Inverness, Nairn, Badenoch and Strathspey MP keeps pressure on Westminster to settle Universal Credit bill with Highland Council
North SNP MP Drew Hendry is maintaining pressure on the UK government to repay Highland Council hundreds of thousands of pounds it is owed after the region was used as the guinea pig for the roll out of Universal Credit.
The Inverness, Nairn, Badenoch and Strathspey MP today received a commitment from the secretary of state for work and pensions Amber Rudd that the matter now has her personal attention.
Under Freedom of Information request put to the council last year, Mr Hendry discovered the local authority was, by last October, out of pocket to the tune of £2.5 million due to Universal Credit.
According to council reports, more than £640,000 of these costs were incurred because of the added time and effort it now takes to administer processes around the welfare scheme.
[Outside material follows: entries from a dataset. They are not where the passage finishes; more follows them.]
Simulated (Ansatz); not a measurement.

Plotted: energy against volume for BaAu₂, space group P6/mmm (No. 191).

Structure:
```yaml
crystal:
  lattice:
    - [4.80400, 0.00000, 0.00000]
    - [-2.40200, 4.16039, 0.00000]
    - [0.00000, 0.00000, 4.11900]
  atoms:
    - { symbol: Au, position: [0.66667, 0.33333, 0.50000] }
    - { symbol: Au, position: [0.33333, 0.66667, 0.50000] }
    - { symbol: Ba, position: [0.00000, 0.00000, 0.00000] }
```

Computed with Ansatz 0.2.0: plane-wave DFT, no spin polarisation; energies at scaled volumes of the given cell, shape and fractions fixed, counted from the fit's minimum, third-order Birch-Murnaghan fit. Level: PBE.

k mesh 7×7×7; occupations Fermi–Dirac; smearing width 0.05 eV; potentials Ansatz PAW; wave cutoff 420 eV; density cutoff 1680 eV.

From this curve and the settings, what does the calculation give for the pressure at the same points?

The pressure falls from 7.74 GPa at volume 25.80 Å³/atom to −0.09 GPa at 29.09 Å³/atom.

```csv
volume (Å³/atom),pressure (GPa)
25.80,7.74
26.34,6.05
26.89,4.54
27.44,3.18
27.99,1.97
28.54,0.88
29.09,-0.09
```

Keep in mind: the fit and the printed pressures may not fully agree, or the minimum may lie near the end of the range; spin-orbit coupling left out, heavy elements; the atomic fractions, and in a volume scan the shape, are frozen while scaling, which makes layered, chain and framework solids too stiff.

That includes several additional manual processes that had to be introduced to work around the failing system, the remainder of the costs relate to rent arrears and additional bad debt provisions.
Mr Hendry raised the matter in parliament on several occasions and he recently met employment minister Alok Sharma MP, alongside council officers, to demand that the money is repaid.
Previously, the local authority was told in correspondence from the department of work and pensions that it would refuse to settle the debt.
Mr Hendry said: “It really is well past time that this debt was settled by the UK government.
“The previous work and pensions minister is on record saying that no local authority should lose out financially as a result of Universal Credit, yet Highland Council continues to have to prop up the failing system with its own cash – money it can ill afford.
“In October last year, additional administration costs alone were over £640,000 – just think about the difference this money would make in our communities.
“The Highland Council benefits and welfare reform team are experts at dealing with Universal Credit, they led the pilot, and are one of the top six highest performing teams across the UK.
“They’ve also been recognised as the Institute of Revenues, Rating & Valuation benefits and welfare reform team of the year. If this leading team is incurring this level of additional costs to administer Universal Credit, one can only imagine the money other councils are going to lose as Universal Credit is rolled out further.
“Officers at Highland Council couldn’t have been clearer in their analysis of these costs. It is unacceptable that Highland Council taxpayers have to continue to pick up the bill for the UK government’s failing Universal Credit project and I will be keeping the pressure on the UK government until this money is paid back.”
The introduction of the welfare system in the Highlands has been blamed for the spike in demand for food banks across the region, including in areas where previously there had been none.